UA "detection" is an unworkable mess (i.e. a bad idea) when it's trying to differentiate between different consumer web browsers. But UA detection works just fine when it's only trying to differentiate between browsers as a whole, and things that are not browsers—like web spiders, or curl(1), or your native client app.

I have a feeling that this is the latter case. The detection code was likely written to give a higher QOS priority to direct browser access, and a lower QOS priority to the native OneDrive sync service built into Windows (because it happens in the background.) But in doing so, they probably made the check ask the wrong question—"is this a browser" instead of "is this our client"—and thus wrote the check with a browser whitelist pattern (that was never tested outside of UA strings from browsers on Windows), rather than a blacklist pattern (their one sync-service UA.)

Doesn't giving web crawlers different pages than the user facing UI get you kicked out of search engine indexes? The original ticket indicated different pages were served, not just QOS.
(I think) we're talking about pages served to logged-in users—i.e. the pages for files and folders in a given user's OneDrive account. Web crawlers wouldn't be able to reach those either way, so it (inconveniently from a fail-early perspective) wouldn't affect anything if the detection code does something stupid/crazy in the case of crawlers.
You don't know when this code was written or what the original purpose was. User agent detection used to be a best practice. Onedrive for business is a mountain of legacy software going from sharepoint to groove to who knows what. This bug could be buried in some library that was written 5+ years ago. Maliciously going out of your way to not support Linux sounds like a good way to have your code review rejected.
To this day, user agent detection is the only (practical) way to avoid sending large polyfills to the 95% of clients that don't need them.
> No company should _ever_ use user-agents for feature detection

Wrong.

There are plenty of bugs that cannot be detected using feature detection, especially with events and <input> elements. Sometimes you can find a browser-agnostic workaround, but sometimes the only solution is to sniff the browser.

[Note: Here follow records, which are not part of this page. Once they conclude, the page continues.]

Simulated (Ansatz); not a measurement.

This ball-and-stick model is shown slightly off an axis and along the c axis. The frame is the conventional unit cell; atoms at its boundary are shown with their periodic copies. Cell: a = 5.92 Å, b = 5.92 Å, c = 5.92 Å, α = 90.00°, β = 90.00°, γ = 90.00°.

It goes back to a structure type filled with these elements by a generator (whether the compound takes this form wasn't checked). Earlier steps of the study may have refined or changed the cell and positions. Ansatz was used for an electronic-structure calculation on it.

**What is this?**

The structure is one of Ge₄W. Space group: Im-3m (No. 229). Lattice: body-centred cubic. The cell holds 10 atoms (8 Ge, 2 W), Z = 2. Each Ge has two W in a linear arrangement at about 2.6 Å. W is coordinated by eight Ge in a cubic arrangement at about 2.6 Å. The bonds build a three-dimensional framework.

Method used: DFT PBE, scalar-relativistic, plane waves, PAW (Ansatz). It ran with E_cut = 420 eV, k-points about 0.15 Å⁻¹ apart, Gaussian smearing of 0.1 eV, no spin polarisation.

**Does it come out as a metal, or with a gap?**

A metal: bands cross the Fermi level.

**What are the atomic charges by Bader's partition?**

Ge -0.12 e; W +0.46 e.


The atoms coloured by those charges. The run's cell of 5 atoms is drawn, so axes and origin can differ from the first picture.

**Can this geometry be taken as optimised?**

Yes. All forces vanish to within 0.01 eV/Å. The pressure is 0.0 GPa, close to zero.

It is especially necessary if you need to support "obsolete" browsers that your customers still use.

It is important to really try and avoid browser sniffing when "fixing" bugs in current versions of browsers (since your "fix" is likely to break in future versions).

Note, feature detection usually implies that you are using JavaScript.

Yea, call my cynical, but Microsoft Office is one of the few applications that doesn't have a good alternative on Linux. So this seems like a ploy to stop people from using Linux. At least the ones that would like to use Microsoft Office.